Understanding the Validity of PDE Solutions with Variable Substitution

[bullet_ballet]

"Verify that, for any C¹ function f(x), u(x, t) = f(x - ct) is a solution of the PDE u_t + c u_x = 0, where c is a constant and u_t and u_x are partial derivatives."

I managed to get the solution for this and a similar problem by showing that the new variable (x - ct in this case) satisfies the PDE, but why does doing that work? Is it because if x-ct is a solution so is any function of it? That just doesn't sound right since you'd need at least two linearly independent solutions to make that kind of generalization. Or maybe I'm just an idiot. :)

Mucho thanks if anyone can point out what basic thing I'm missing.

 

[Clausius2]

"Verify that, for any C¹ function f(x), u(x, t) = f(x - ct) is a solution of the PDE u_t + c u_x = 0, where c is a constant and u_t and u_x are partial derivatives."

I managed to get the solution for this and a similar problem by acting on what the new variable is (x - ct in this case), but why does doing that work? Is it because if x-ct is a solution so is any function of it? That just doesn't sound right since you'd need at least two linearly independent solutions to make that kind of generalization. Or maybe I'm just an idiot. :)

Mucho thanks if anyone can point out what basic thing I'm missing.

f(x-ct) represents a function that is moving along the x-axis with velocity c. The variable x-ct is widely used in wave propagation phenomena, because making this traslation you are traveling just over the wave edge, so that some variables remain constant viewed at that point. It is true that f(x-ct) is the solution of your PDE (named a characteristic equation), but f has to be figured out by means of your boundary conditions.


I'm not sure of having answered you completely.

 

[bullet_ballet]

I don't think I was specific enough. I was asking why I could use x-ct to satisfy the PDE and show that f(x-ct) is therefore a solution.

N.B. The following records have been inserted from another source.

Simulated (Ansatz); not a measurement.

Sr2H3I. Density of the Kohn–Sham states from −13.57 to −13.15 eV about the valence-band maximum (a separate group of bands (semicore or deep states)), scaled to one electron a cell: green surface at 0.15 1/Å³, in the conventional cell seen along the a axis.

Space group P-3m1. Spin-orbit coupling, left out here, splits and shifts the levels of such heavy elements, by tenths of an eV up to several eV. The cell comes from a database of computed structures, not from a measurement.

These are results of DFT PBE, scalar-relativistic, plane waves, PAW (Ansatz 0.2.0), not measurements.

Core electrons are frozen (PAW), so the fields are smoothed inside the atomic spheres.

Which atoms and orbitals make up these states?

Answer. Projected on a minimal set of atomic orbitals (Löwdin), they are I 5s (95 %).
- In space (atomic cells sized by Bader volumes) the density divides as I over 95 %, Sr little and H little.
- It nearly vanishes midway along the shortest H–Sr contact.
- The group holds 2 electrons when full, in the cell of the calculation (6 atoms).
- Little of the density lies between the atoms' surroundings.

Having done this for a couple of different problems, it seemed like I could draw the conclusion that if the PDE held for some a(x,t), then the solution to the PDE could be stated as u(x,t) = f(a(x,t)).

 

[Clausius2]

Having done this for a couple of different problems, it seemed like I could draw the conclusion that if the PDE held for some a(x,t), then the solution to the PDE could be stated as u(x,t) = f(a(x,t)).

x-ct is NOT a solution of your PDE. It's only a "special variable" which enhances a simpler solution. Why, because viewing your PDE one can establish:

$$\frac{dx}{dt}=c$$ ----> along the rect $$x-ct=x_o$$ u(x,t)=f(xo) is a constant.

f is a solution of your PDE but x-ct is not a solution.

 

[arildno]

Sure, Clausius2!
u(x,t)=x-ct is certainly A solution of that differential equation.
(f is here the identity function)

 

[Clausius2]

Sure, Clausius2!
u(x,t)=x-ct is certainly A solution of that differential equation.
(f is here the identity function)

You are not allowed to substitute any value for f if you do not know (as me) the boundary conditions. So that, for the problem he posted, f=1 is not a general solution. Perhaps some boundary conditions enhances your reply, but this is not the case.

 

[arildno]

Without boundary conditions, a differential equation has a multitude of solutions.
If you put on boundary conditions and the problem is well-posed, you'll have a unique f satisfying BOTH the differential equation and the boundary conditions.
I never said f=x-ct (or f=1) are a GENERAL solution, I said it was A solution.

 

[Clausius2]

Without boundary conditions, a differential equation has a multitude of solutions.
......
I never said f=x-ct (or f=1) are a GENERAL solution, I said it was A solution.

Ok Norwegian (well written?, sorry if not) friend, If you want we could come up with a settlement:

u=x-ct is only a solution for a concrete boundary conditions.
u=f(x-ct) is the most general solution (not general in the sense you wrote, only in the sense of generallity) for that problem.

Is it Ok?

 

[arildno]

u=f(x-ct) is certainly, indisputably, factually and necessarily the most general solution (of the differential equation).

There exist a well-posed problem in which u(x,t)=x-ct is the unique solution.
Is that OK?

(I don't think we had much disagreement in the first place..)

 

[Clausius2]

Ha Ha Ha! :rofl:

OK! We have reached an agreement!

Where are the beers?

(What would say Bullet Ballet of all this stuff? )

 

[arildno]

I think is his answer..